Malaysian palm oil soars

20 Jan, 2011

Malaysian palm oil rose to a fresh one week high on Wednesday, tracking comparative oils higher on persistent uncertainty about whether output can keep pace with robust demand. Vegetable oil prices may have restarted their rally as heavy rains stall harvesting in Southeast Asian oil palm estates and Argentine soya crops continue to suffer from insufficient rains.
The benchmark April 2011 crude palm oil contract on Bursa Malaysia Derivatives ended up 1.7 percent at 3,732 ringgit ($1,220) a tonne after going as high as 3,735 ringgit, a level unseen since January 11. Overall, traded volume stood at 26,000 lots of 25 tonnes each, compared with a total of 11,293 lots on Tuesday. "The market is quite strong," said one trader.
"Bean oil in the United States was up yesterday, Dalian was also up - so everything externally looks positive. "The market is going on a buying spree," he added. "The market has resumed upwards, on the back of Malaysian weather still being uncertain and not being positive for the crop."
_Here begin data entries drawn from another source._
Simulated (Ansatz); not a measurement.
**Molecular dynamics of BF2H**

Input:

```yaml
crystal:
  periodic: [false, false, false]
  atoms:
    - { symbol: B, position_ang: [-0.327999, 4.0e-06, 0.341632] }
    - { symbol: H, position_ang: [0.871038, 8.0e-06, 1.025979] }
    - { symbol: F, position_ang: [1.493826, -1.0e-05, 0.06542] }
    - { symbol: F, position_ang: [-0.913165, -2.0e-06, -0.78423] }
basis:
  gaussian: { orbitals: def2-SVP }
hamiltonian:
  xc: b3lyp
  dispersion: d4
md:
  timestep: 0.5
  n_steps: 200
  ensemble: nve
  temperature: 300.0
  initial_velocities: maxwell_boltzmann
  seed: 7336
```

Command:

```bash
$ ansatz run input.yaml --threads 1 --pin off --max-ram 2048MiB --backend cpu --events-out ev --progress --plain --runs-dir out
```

Malaysian markets are closed for a holiday on Thursday. ICDX's April CPO futures contract was at 10,915 rupiah per kg, compared to 10,825 rupiah per kg when it opened. Market volume was 2,020 lots of 10 tonnes each. Traders are also mindful of an expected 5 percent rise in export taxes to 25 percent due in February in Indonesia, the world's largest palm oil producer. "It was already factored into the market earlier," a trader said. "Indonesia is trying to protect its domestic prices." "(But) demand is still there, with uncertainty on production and supplies," he added.
Palm oil and soyaoil prices are likely to rally this year after Malaysia's stocks-to-use ratio fell to its lowest in seven years on tightening supplies and firm demand from Asian buyers.
The ratio, which shows the level of ending stocks as a percentage of total demand, fell to 9.2 percent in Malaysia for 2010 due to erratic weather curbing output for the past two years and rising orders from China and India. The most-active September 2011 soyaoil on the Dalian Commodity Exchange rose 1.5 percent. US soyaoil for March climbed 0.8 percent. "China soyaoil trekked higher overseas markets today," said a trader in Shanghai.
"Local factors including Beijing's move to control price hike by releasing vegetable oils reserve has faded away." US crude rose to near $92 a barrel on Wednesday, boosted by a fall in the dollar to two-month lows, while Brent crude extended gains on worries over a supply crunch.